NavList:
A Community Devoted to the Preservation and Practice of Celestial Navigation and Other Methods of Traditional Wayfinding
From: Frank Reed
Date: 2026 Feb 5, 16:20 -0800
Around local noon, there's a period I call the "hang time" during which the altitude of the Sun does not measurably change. With a parablic approximation of the noon curve, which is accurate under the majority of cases, the hang time in minutes is given with good accuracy by:
hangT = 11 × √(s) × √(tan Lat - tan Dec),
where s is the sensitivity of your sights in minutes of arc (might as well assume s=1 for a first estimate), and, of course, Lat and Dec are the observer's latitude and the declination of the body reaching the meridian, respectively. In the case of a Noon Sun sight, the dec is the declination of the Sun which is limited within the range -23.45° to +23.45°. If in addition we limit the Latitude to less than 50° or 60°, then there's an even easier approximation for the hang time:
hangT = 1.5 × √s × √ZD₀,
where ZD₀ is the Sun's zenith distance at local noon in degrees. The nice thing about this easy approximation is that you can do it in your head, and it's plain how the duration depends on the observation sensitivity and the noon zenith distance.

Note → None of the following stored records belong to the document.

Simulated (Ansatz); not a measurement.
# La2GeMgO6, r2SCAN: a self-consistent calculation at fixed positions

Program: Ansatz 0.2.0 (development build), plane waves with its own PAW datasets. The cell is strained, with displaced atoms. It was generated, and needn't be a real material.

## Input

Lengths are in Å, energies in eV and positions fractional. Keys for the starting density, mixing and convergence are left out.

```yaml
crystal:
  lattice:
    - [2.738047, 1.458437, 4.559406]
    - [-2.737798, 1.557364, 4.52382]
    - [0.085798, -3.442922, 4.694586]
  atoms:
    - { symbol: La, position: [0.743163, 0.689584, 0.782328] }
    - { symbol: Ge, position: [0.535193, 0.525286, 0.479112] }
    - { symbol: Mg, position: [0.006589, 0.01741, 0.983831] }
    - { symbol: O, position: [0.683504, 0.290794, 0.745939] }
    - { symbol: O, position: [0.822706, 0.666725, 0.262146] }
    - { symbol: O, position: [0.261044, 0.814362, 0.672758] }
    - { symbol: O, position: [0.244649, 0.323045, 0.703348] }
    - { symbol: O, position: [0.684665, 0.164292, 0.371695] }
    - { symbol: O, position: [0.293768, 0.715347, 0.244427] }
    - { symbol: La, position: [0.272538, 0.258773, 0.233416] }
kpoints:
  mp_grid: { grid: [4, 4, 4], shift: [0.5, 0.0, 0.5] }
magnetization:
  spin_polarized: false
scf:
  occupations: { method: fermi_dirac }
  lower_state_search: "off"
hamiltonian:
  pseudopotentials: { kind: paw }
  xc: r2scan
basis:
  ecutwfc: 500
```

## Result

Example: Suppose we stick with a sensitivity of 1.0 minutes of arc. And suppose the Dec is -15°, as it will be in two days. For a latitude of +40°, the nearly exact version above gives a hang time of 11.6 minutes while the quick approximation gives 11.1 minutes. And sure enough, if you check, in that latitude on Saturday for over 11 minutes around local noon, the altitude of the Sun is within one minute of arc of its peak "noon" value.
The reason we need to know this, of course, is so that we don't treat the apparent event of local noon as an event with a precisely defined time. Noon lasts a while!
Frank Reed
PS: Of course, in the equations above, you can move "s" inside the other square root. I like them separated like this to emphasize their independent significance. The Lat and Dec (and ZD at noon) depend on our geographic and temporal circumstances. By contrast the sensitivity depends on our sextants, our skills, and our willingness to accept some uncertainty in our sights. Both of these factors enter the hang time equation as a factor under a square factor.